The Money Cult, Capitalism, Christianity and the Unmaking of the American Dream by Chris Lehman
Much has written about the interweave of Christianity (especially Protestantism, capitalism, the industrial revolution and the American Dream). Several historians have tackled the subject such as John Kenneth Galbraith though few theologians have perused the subject in-depth without apology though Reinhold Niebuhr and Martin Marty had some excellent thoughts about it. Mike Novak tried to offer cover for capitalism but stumbled intellectually. Why? There is no cover. Though this work is written by a journalist the result remains exceptional with some added provocative scholarly insights.
The author’s work rips apart the myth that Wall Street bankers are ‘Prometheus’ job creators. Religion in America was never really secularized, and instead the market was sanctified, as this study so aptly documents.
Lehman shows how the wealthy are/were able to manipulate the thinking of average Americans in believing that people became wealthy as a result of God’s work. In other words, “God appoints different outcomes to different people and the poor must embrace a benevolent view of their social betters.”

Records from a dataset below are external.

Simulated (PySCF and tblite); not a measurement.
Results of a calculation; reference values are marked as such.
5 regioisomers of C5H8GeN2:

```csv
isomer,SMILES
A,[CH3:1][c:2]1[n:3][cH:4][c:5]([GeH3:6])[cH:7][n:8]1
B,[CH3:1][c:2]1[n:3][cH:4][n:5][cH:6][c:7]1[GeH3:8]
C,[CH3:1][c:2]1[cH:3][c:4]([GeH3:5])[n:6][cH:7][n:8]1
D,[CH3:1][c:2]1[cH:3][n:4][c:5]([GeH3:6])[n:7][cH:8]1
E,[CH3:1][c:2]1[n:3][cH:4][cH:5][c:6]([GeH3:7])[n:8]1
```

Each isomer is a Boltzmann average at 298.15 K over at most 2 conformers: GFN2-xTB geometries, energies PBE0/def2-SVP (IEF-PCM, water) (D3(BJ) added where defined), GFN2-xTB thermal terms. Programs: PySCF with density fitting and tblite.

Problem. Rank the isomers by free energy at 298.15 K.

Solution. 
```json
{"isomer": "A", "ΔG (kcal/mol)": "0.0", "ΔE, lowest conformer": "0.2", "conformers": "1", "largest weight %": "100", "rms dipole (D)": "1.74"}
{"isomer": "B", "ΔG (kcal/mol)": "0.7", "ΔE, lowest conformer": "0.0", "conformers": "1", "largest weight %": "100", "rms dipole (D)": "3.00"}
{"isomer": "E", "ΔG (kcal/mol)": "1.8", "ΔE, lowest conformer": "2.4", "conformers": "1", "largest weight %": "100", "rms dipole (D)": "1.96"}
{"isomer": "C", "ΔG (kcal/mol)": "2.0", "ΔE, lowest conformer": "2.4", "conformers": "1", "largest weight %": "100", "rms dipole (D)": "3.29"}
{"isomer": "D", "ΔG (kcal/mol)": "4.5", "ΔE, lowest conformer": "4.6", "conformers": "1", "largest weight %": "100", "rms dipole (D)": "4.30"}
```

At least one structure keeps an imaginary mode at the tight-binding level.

The protestant assault since the industrial revolution on the public conscience amounted to creative destruction – “a relentless dismantling of old structures of enterprise in the perennial quest for new and improved system of production through the conversion of believers.”
The resulting development of the prosperity gospel is hypocritical, manipulative and has done more damage to democracy than previously thought. The author states, ”It’s important not to absolve the current mega corps of prosperity minded mega pastors for their silence before the unconscionable spectacle of American rights and so far successful effort to create socially engineered suffering for the poor in order to realize short-term gains….” the well-heeled players in capitalism are just that – players.
The author relates, “How the once austere and communal version of dissenting Protestantism developed such a ripe recruiting ground for sanctified capitalism of our financialized, upward skewered and uniquely destructive market order.”
Lehman has offered a provocative, well researched commentary on the symbiotic relation between Christianity, capitalism and the abuses of the privilege / wealthy. The future is uncertain at the best and Lehman’s work is frank, readable and quite disturbing as is the future of the United States.